A search engine is a web-based tool that enables users to locate information on the World Wide Web. Popular examples of search engines are Google, Yahoo!, and MSN Search. Search engines utilize automated software applications (referred to as robots, bots, or spiders) that travel along the Web, following links from page to page, site to site. The information gathered by the spiders is used to create a searchable index of the Web.
To simplify, think of a search engine as having two components. First, a spider/web crawler trolls the web for content that is added to the search engine's index. Then, when a user queries a search engine, relevant results are returned based on the search engine's algorithm. Early search engines were based largely on-page content, but as websites learned to game the system, algorithms have become much more complex and search results returned can be based on literally hundreds of variables. There used to be a significant number of search engines with significant market share. Currently, Google and Microsoft's Bing control the vast majority of the market. (While Yahoo generates many queries, their back-end search technology is outsourced to Microsoft.)
How a Search Engine Works
Because large search engines contain millions and sometimes billions of pages, many search engines not only just search the pages but also display the results depending on their importance. This importance is commonly determined by using various algorithms. As illustrated in the image below, the source of all search engine data is a spider or crawler, which automatically visits pages and indexes their contents.
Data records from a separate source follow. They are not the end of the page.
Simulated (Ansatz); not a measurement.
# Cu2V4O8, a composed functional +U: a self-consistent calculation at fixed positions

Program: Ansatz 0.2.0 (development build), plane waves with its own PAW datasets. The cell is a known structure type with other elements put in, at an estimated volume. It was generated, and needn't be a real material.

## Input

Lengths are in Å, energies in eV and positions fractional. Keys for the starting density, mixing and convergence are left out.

Once a page has been crawled, the data contained in the page is processed and indexed. Often, this can involve the steps below.
- Strip out stop words.
- Record the remaining words on the page and the frequency at which they occur.
- Record links to other pages.
- Record information about any images, audio, and embedded media on the page.
The data collected above is used to rank the page and is the primary method a search engine uses to determine if a page should be shown and in what order. Finally, once the data is processed, it is broken up into one or more files, moved to different computers, or loaded into memory where it can be accessed when a search is performed.
Common Search Engines
In addition to Web search engines other common types of search engines include the following:
- Local (or offline) Search Engine: Designed to be used for offline PC, CDROM or LAN searching usage.
- Metasearch Engine: A search engine that queries other search engines and then combines the results that are received from all.
- Blog Search Engine: A search engine for the blogosphere. Blog search engines only index and provide search results from blogs
Types of Search Engines
A search engine type is determined by how the information contained in its catalog or database is collected. There are three main types of search engine tools:
- Search directories or indexes
- The sites in the catalog or database of a search directory or index are compiled by humans; not an automated software program. The sites are submitted, then assigned to the appropriate category.
- Some search directories or indexes do not consider content when adding pages to their catalog. Others collect, rate, or rank materials. Some search directories include annotations that evaluate, review or otherwise describe the content.
- Yahoo and LookSmart are examples of search directories or indexes.
- Hybrid search engines
- Hybrid search engines will present both crawler-based results and human-powered listings. Usually, a hybrid search engine will favor one type of listings over another.
- MSN Search is more likely to present human-powered listings over its crawler-based results, especially for more obscure queries.
- Meta search engines
- A meta search engine is a tool that helps to locate information available via the WWW.
- It provides a single interface that enables users to search many different search engines, indexes, and databases.
- Therefore Meta search engines are capable of searching several search engine databases at once.
Search Engine Technology
A search engine maintains the following processes in near real-time:
- Indexing: Indexing means associating words and other definable tokens found on web pages to their domain names and HTML-based fields. The associations are made in a public database, made available for web search queries. A query from a user can be a single word. The index helps find information relating to the query as quickly as possible. Some of the techniques for indexing, and caching are trade secrets, whereas web crawling is a straightforward process of visiting all sites on a systematic basis.
- Searching: Typically when a user enters a query into a search engine it is a few keywords. The index already has the names of the sites containing the keywords, and these are instantly obtained from the index. The real processing load is in generating the web pages that are the search results list: Every page in the entire list must be weighted according to information in the indexes. Then the top search result item requires the lookup, reconstruction, and markup of the snippets showing the context of the keywords matched. These are only part of the processing each search result on a web page requires, and further pages (next to the top) require more of this post-processing.